Football Portraits

A couple of weeks ago I was tasked with covering Missouri’s football media and fan day. This included some portraits of a few players for featured articles in the Tribune’s college and high school football preview insert, First and Ten. It’d been a while since I’d done a portrait, and the room I was assigned to use at the stadium was the visiting locker room, which didn’t really have air so to speak. So not only was I nervous, I was sweaty. But then again, everyone in that room was sweaty.

A few days before Parker, the photo editor, and I went down to the Trib’s studio and worked out some setups for the portraits. There is a basic look that we’ve gone with for the First and Ten and we wanted to stick to that while still visually alluding to the stories the photos would go with.

For quarterback James Franklin the premise was pretty simple. Franklin was raised in a relatively sheltered home and ended up becoming a pretty modest, well mannered, and nice guy because of it. So the light set up was pretty simple. Two speedlights set off to the side about even with his head. The rest was letting Franklin be the guy he was and getting that All-American smile out of him. Which wasn’t hard. The conversation when I gave him directions went like this:

Me: “Let’s see that smile you give all the ladies.” Franklin: “Nah, just the one.”

The second portrait of the day involved three of Missouri’s linebackers, which the sports department had nicknamed the God Squad. The gist of the story was these three guys have strong Christian beliefs that they believe help them to succeed not only off the field, but on it as well. This quote from the story pretty much sums it up:

“The fusion between faith and football is not unique in college or pro locker rooms, but there’s a particularly strong thread tying together the 2011 Missouri defense, a collection of mild-mannered, devout Christians who would like nothing more than to rip off your head.”

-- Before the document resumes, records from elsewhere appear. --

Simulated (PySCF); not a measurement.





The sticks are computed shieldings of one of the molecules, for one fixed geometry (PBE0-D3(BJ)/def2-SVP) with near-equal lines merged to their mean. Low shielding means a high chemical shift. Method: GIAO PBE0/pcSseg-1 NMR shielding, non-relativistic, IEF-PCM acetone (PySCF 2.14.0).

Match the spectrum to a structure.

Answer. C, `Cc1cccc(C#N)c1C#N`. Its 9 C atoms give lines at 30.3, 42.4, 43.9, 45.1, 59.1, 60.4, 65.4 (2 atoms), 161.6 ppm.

The concept for this shot wasn’t too much of a stretch. I wanted to do something with god light and Parker suggested grouping them for a single portrait. We were also trying to streamline things as much as possible since we weren’t sure who I would get access to first, so we didn’t want to make the portraits radically different. The result, in my opinion, kind of combines god light with a little bit of Bohemian Rhapsody.

There are a few things I would have done different, but overall I was pleased with the outcome.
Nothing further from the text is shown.